Detained county official pays back bribes
Taiwan News, Staff Writer
2014-07-15 02:47 PM

TAIPEI (Taiwan News) – Former Taoyuan County Vice Magistrate Ye Shi-wen handed over NT$4 million (US$133,000) in bribes he received on a construction project in Linkou, New Taipei City, to prosecutors, reports said Tuesday.
Ye was initially detained and immediately sacked as he was accused of accepting NT$16 million (US$532,000) from Farglory Group Chairman Chao Teng-hsiung in return for awarding his company the contract to build low-cost apartments in Pateh, Taoyuan County. He had reportedly asked for NT$26 million (US$866,000).
However, he later also admitted having received money for a similar deal on the Linkou apartment project known as A7.
Media reports said Tuesday that Ye’s attorney had wired the NT$4 million he received for that contract to an account held by the Taipei District Prosecutors Office on Monday.
Admitting to having accepted bribes and paying the money would help Ye obtaining a lighter punishment from the courts, reports said.
Ye, Chao and a close associate at Farglory, Wei Chun-hsiung, were still being held in detention. Tsai Jen-huei, a retired architecture professor who served as an intermediary between the tycoon and the official, was freed on bail July 9 after he accepted to serve as a witness for the prosecution.
Tsai reportedly picked up cash for bribes at a Farglory office in Taipei, stuffed it in a trunk and delivered it to Ye in person.
Last month, Chao, one of the nation’s highest-profile businessmen, tried several times to be freed on bail, but his appeals against his detention were repeatedly defeated. He claimed he had told prosecutors everything he knew about the Pateh case, but they claimed he could still collude with other suspects or escape overseas.

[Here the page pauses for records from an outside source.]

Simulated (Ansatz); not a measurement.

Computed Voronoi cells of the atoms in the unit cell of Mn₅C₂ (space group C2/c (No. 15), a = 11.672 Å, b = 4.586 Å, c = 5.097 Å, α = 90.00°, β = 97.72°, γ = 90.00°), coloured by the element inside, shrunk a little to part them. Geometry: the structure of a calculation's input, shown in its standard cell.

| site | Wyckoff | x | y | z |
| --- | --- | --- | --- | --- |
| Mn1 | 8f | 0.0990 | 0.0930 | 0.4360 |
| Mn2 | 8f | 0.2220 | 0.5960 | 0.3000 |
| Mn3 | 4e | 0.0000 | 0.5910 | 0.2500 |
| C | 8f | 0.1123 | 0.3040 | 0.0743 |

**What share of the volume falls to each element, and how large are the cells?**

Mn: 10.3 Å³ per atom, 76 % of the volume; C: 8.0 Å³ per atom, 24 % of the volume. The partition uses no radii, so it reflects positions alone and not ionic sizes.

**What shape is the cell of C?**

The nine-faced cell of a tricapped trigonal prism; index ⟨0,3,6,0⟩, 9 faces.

After the Pateh scandal broke, Taoyuan County Magistrate John Wu immediately sacked Ye, who was also expelled from the ruling Kuomintang. Because Ye served in an important position at the Ministry of Interior before he joined the Taoyuan County Government last year, suspicions arose that he might have had a hand in illegal practices surrounding other construction deals. Ye also played a key role in promoting the county’s Aerotropolis project and the “Giant Egg” sports stadium in Taipei, though no corruption allegations have been leveled in those cases yet.